Blog
kafkadisaster-recoverytestinggame-dayreliability

[Kafka DR 5] DR Drills and Validation — Replication Alone Isn't Enough

A replication dashboard showing green does not prove recoverability. Learn how to measure your live RPO with MM2 heartbeats, measure your actual RTO with Game Days, and prove DR works with cross-cluster consistency validation.

Data DynamicsJune 17, 202614 min read

Your DR cluster is receiving replication right now, this very second. The replication metrics on your dashboard are green, and MirrorMaker 2 hums along without missing a beat. But here's a question: if the primary cluster died right now, would failing over to DR actually bring the service back to life? Would consumers resume processing from exactly where they left off? Is your "RTO: 30 minutes" promise a measured number, or a hope?
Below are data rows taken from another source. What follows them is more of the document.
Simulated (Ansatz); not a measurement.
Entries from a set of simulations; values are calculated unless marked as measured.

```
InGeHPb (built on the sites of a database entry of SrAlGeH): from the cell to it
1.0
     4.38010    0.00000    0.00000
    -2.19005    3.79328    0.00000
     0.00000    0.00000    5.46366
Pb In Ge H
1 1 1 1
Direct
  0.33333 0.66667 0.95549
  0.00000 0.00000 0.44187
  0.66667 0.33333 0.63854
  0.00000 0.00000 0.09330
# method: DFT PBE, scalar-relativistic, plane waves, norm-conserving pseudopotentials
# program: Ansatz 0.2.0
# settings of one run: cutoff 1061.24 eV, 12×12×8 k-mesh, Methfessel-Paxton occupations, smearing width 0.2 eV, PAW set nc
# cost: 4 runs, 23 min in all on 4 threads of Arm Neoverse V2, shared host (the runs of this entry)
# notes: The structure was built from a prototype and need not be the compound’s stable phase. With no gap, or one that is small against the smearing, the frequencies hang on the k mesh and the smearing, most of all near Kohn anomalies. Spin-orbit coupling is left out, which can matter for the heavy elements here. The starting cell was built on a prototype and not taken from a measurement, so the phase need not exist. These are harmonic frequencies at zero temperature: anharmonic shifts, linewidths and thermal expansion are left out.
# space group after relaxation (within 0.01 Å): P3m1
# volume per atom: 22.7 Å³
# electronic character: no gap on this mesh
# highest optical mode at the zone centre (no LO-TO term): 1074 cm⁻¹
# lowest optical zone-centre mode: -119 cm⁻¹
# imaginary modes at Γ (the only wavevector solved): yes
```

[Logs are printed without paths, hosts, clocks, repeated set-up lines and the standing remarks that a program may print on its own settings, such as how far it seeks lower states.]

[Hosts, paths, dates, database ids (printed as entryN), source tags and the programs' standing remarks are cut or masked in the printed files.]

If you can't answer that question with confidence, your DR is not an asset — it's a liability. A DR setup that has never been exercised is merely "a configuration you believe will recover," not "a system that recovers." This is the final installment of our Kafka DR series, and it covers how to turn replication into a verifiable guarantee: measurement, drills (Game Days), consistency validation, and observability.

What you'll learn in this post

  • Why recoverability isn't guaranteed even when replication is "green"
  • How to measure live RPO (replication lag) with MM2 heartbeats and alert when it breaches the budget
  • How to design a Game Day (DR drill) and measure your actual RTO
  • Cross-cluster consistency validation — message counts, checksums, canaries, offset-translation correctness
  • The failures drills routinely expose, and how to automate the validation loop

1. The Trap of "Replication Is Green"

The most common delusion teams fall into after building DR is the belief that "replication is running, therefore we will recover." These are entirely different propositions.

"Replication is healthy" means "the primary cluster's data is flowing to the DR cluster." "We will recover" means "when the primary cluster is gone, the DR cluster alone lets producers and consumers resume normal operation." Between the two sits a pile of unverified assumptions.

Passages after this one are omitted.